You want lots of input. You also want some deliberate practice making sentences, though in smaller portions than the input.


If this is of interest, I’ve been publicly releasing a series of educational Nix videos I originally recorded for developers at Shopify that you may also enjoy: https://www.youtube.com/playlist?list=PLRGI9KQ3_HP_OFRG6R-p4...

Suppose product development has slowed down, reported bugs have increased 30% since last month, and sprint velocity is down by 40%. Your engineer is feeling desperately unhappy and is terrified of building new features because of the risk to the system as a whole.

They want to stop building new features and refactor some of the system architecture. But what do you think their unmet universal need is here?

If I were in a situation like that, my "unmet universal need" would be "a manager that understands the concept of technical debt and taking time for unit testing as opposed to spouting mindless psycho-babble at me".

More seriously, this article reinforces my view of NVC as a fundamentally hostile communication framework. By framing itself as the "non-violent" option, it makes any other form of communication "violent" by default, allowing the first person to wield NVC to claim an advantage. "See, I'm being non-violent," he or she will say, and it will serve as an universal shield against all who would object to their claims.

My take is that if you're in a situation where reported bugs have increased 30% and sprint velocity is down by 40%, no amount of NVC is going to solve that. What is going to solve it is management that's clued in to the problems at hand. Is it that too much feature work has been done, too quickly, leaving no time for the engineers to attend to technical debt? Is it that the application's architecture is unfit for the problem to which it is being applied, leading to lots of hacks and workarounds? Is it that the engineers are incompetent, and should be replaced?

In my experience situations where the bug-count goes up by 30% and sprint velocity goes down by 40% don't just happen out of nowhere. In every situation I've been in where that's happened, management has been warned repeatedly and well in advance that engineering was implementing short term hacks that would come back to bite us later on. To respond to something you were warned about with NVC baby-talk (as opposed to a clear and forthright, "Yeah, we screwed up, how do we go forward from here?") seems like it would just make the problem worse.

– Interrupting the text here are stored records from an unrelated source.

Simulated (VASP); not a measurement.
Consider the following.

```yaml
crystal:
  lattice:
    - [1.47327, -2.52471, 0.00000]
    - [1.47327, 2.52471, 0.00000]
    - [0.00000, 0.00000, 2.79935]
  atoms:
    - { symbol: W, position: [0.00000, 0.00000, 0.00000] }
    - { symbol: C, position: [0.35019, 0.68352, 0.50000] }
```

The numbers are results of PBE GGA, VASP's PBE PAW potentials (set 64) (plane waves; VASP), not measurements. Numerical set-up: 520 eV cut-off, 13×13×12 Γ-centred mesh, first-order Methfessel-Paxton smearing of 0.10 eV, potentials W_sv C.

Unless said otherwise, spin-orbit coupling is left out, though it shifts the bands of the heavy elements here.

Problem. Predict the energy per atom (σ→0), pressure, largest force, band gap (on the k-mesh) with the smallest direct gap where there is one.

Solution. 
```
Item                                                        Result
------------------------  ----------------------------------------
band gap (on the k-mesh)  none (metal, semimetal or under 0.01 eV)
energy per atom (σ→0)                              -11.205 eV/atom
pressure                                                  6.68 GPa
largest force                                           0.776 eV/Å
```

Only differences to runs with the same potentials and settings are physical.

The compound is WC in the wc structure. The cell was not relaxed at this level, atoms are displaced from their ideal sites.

Can someone link me some "llvm4retards"-ish kind of tutorial?

Also which language has best llvm wrapper libraries except cpp/c? would be it possible to do it in c#/go?


Yet another proof for the following:

1. It's reasonable to claim that amd64 (x86_64) is more secure than x86. x86_64 has larger address space, thus higher ASLR entropy. The exploit needs 10 minutes to crack ASLR on x86, but 70 minutes on amd64. If some alert systems have been deploy on the server (attacks need to keep crashing systemd-journald in this process), it buys time. In other cases, it makes exploitation infeasible.

2. CFLAGS hardening works, in addition to ASLR, it's the last line of defense for all C programs. As long as there are still C programs running, patching all memory corruption bugs is impossible. Using mitigation techniques and sandbox-based isolation are the only two ways to limit the damage. All hardening flags should be turned on by all distributions, unless there is a special reason. Fedora turned "-fstack-clash-protection" on since Fedora 28 (https://fedoraproject.org/wiki/Changes/HardeningFlags28).

If you are releasing a C program on Linux, please consider the following,

    -D_FORTIFY_SOURCE=2         glibc hardening

    -Wp,-D_GLIBCXX_ASSERTIONS   glibc++ hardening

    -fstack-protector-strong    stack smash protection

    -fstack-clash-protection    stack clash protection

    -fPIE -pie                  better ASLR protection

    -Wl,-z,noexecstack          don't allow code on stack

    -Wl,-z,relro                ELF hardening

    -Wl,-z,now                  ELF hardening
Major Linux distributions, including Fedora, Debian, Arch Linux, openSUSE are already doing it. Similarly, Firefox and Chromium are using many of these flags too. Unfortunately, Debian did not use `-fstack-clash-protection` and got hit by the exploit, because it was only added since GCC 8.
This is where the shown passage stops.